Bitcoin price ended last week on a rough three-day run, as a drop from around $1,100 per coin to about $950 per coin erased $2 billion in value off of the cryptocurrency.
The big price drop comes as rival factions in bitcoin land are waging a rather pitched battle over the digital currency’s future and the potential currency split.
The issue comes because there is a massive backlog in bitcoin transactions waiting to occur — over the last six months, the number of backlogged transactions has actually tripled, according to reports from bitcoin wallet Blockchain. Since speed is among the features bitcoin uses to distinguish itself from fiat currency, a traffic jam like this is a major issue.
Out of that issue has risen a group called Bitcoin Unlimited, and BU has a solution for the problem: increasing the size of the block, which would allow more transactions to be bunched together and processed. Some bitcoiners — notably famous advocate Roger Ver — have backed the plan. Others think this plan is a security issue waiting to happen.
The bigger issue — and the one affecting price — is the concern that Bitcoin Unlimited (which already has about 11 percent market share of all the bitcoin mining nodes in existence) could actually change the blockchain that undergirds all bitcoin transactions. Moreover, if more than 50 percent of bitcoin miners adopted the BU plan (a fact they can signal by running the BU software on their node) bitcoin will “fork” into two separate blockchains: Bitcoin Core and Bitcoin Unlimited.
Both blockchains would continue to run as long as there are nodes running them. But there would then be a currency split with essentially two different coins — Bitcoin and Bitcoin Unlimited.
And the possibility of bitcoin splitting off is what has pushed down price over the weekend.
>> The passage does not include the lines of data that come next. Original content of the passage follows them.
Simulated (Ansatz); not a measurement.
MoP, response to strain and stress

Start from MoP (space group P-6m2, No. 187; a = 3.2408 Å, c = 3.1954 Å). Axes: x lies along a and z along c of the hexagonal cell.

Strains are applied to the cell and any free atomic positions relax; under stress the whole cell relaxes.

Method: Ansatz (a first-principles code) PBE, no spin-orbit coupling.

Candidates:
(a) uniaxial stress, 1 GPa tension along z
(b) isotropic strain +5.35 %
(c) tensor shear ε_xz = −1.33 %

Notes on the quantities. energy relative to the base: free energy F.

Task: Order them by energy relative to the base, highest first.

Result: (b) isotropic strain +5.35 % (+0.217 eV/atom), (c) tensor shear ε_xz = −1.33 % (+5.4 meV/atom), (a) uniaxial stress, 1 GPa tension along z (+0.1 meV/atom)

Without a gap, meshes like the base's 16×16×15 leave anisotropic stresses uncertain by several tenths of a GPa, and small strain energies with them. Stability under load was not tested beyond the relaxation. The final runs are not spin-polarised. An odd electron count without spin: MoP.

“Bitcoin traders may have wanted to offset some of their exposure should a fork occur or the scaling deadlock continue, and ether seems to be the most promising alternative. Bitcoin-ether volumes have surged since and are currently rivaling bitcoin-fiat currency trading liquidity,” Aurélien Menant, founder and CEO of Gatecoin, a regulated blockchain assets exchange based in Hong Kong, told CNBC by email on Friday.
The bitcoin price has started to recover some — as of the writing of this article, bitcoin’s price had gotten back up above $1,000 and was heading into the U.S. market opening 1.26 percent up over the previous day.